There is a popular story about a church that was in an area where there were an abundance of homeless people. The members of the church were uncomfortable around these people, and so using the excuse of “safety” did not allow any of the homeless people in to worship.  One of these homeless women, Sally, thought the church was beautiful, and she wanted so desperately to worship there one morning that she tried to sneak in a window.  When she was found, she was carefully escorted out the back.  She approached the pastor during the week and begged to be allowed to come and worship in the church.  After meeting sometime with the session, the pastor finally decided on a plan.  The pastor found Sally and said to her, “Sally, I’ll tell you what.  You go and pray to God and if God wants you here, he’ll find a way to make you look clean enough that the members of our church won’t be afraid of you, and you can come worship here as long as you like.”  While Sally prayed and prayed, she was never made “presentable” enough for the church members.  But one of those times during prayer, Sally experienced a vision in which God said to her, “Don’t worry, my child, about that church.  They won’t let me in either.”
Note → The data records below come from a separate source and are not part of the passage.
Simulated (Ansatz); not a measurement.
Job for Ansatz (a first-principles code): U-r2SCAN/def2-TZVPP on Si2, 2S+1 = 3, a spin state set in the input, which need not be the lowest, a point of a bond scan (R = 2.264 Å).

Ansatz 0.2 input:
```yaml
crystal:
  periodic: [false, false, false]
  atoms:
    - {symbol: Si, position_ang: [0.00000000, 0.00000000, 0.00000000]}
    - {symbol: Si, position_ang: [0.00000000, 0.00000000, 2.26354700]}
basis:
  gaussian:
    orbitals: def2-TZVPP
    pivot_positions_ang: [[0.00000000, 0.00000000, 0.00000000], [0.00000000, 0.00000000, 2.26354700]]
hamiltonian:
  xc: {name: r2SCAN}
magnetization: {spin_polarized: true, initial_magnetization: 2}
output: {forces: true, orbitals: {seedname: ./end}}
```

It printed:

There is something very comforting about drawing lines in the sand.  I believe it helps us define who we are. We define ourselves in part against others, we know ourselves as much by what we are not as by what we are. It can therefore be helpful to have a clear sense of who is on our side and who is not, what we do and believe that is different from what others do and believe.  It is for this reason that as a denomination we struggled for awhile against joining other denominations in the Council of Churches United, otherwise known as COCU, which later became CUIC – Churches Uniting in Christ.  The purpose of CUIC was that we can, as a larger body, do more to help serve the world and each other than we can as individual churches.  But many in our denominations feared that we would lose our distinction and our identity in joining CUIC, they also fought over things like bishop succession and laying on of hands. There were hard and difficult fights against uniting with other Christian churches, all proclaiming Jesus as their Lord and Savior.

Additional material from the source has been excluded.